B: Poland


General introduction

The history of Polish Catholicism and of the Catholic Church in Poland in the years 1815-1914 is inseparably linked with the history of the Poles and the Polish nation. It is a deeply dramatic history, because Poland, divided among three great powers, Russia, Prussia and Austria, was deprived of its own state and independence. The struggle for this independence in different forms dominated the minds of generations of the Polish elites, and influenced the whole of Polish culture and religious life. The remembrance of a great federal Polish-Lithuanian state, which had existed until 1795 and which was increasingly idealised in the memories of the people, reinforced this struggle, and merged with the more recent memories of sacrifices and battles against oppression.

This history must be considered within the more general framework of the history of the national groupings of central-eastern Europe. The territory is that of the three great states formed in the Middle Ages - Hungary, Bohemia and Poland - the last named being linked from the end of the fourteenth century, and formally joined in 1569, with the Grand Duchy of Lithuania, including Belorussia and almost all the Ukraine. This entire area was dominated in the nineteenth century by the three empires mentioned above: Tsarist Russia, Prussia, which would succeed in dominating Germany, and the Austria of the Habsburgs which would become Austria-Hungary.

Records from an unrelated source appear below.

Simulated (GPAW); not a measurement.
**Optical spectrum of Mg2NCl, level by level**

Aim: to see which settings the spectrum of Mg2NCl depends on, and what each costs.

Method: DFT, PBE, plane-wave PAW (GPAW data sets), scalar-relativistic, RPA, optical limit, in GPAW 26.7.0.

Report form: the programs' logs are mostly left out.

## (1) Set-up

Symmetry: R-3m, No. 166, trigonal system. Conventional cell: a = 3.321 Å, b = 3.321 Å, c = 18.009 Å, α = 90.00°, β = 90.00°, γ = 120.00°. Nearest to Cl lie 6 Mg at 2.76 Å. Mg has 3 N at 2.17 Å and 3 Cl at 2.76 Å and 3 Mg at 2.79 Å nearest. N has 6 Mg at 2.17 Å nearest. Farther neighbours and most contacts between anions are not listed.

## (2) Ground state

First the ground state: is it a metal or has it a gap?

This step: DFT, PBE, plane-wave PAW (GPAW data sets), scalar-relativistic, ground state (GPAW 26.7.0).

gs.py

These three powers had an assured place in the European order of the time, which was one of relative peace and increasing prosperity. But they were profoundly undermined by the aspirations of other nations occupying the space corresponding to the three historic monarchies. The history of the rise ofthese aspirations in the course ofthe nineteenth century is complicated and diverse. It was a question not only of the pressures from the dominant empires, but also of the tensions between the oppressed nationalities, their various demands, and their mistrust or even fear of neighbouring peoples. For historical reasons that were still visible in the nineteenth century, the ethnic, cultural and religious map of central-eastern Europe is a rich and exceptionally diverse mosaic that made it difficult to find solutions for the future, but all too easy for empires to play their traditional game of divide and rule.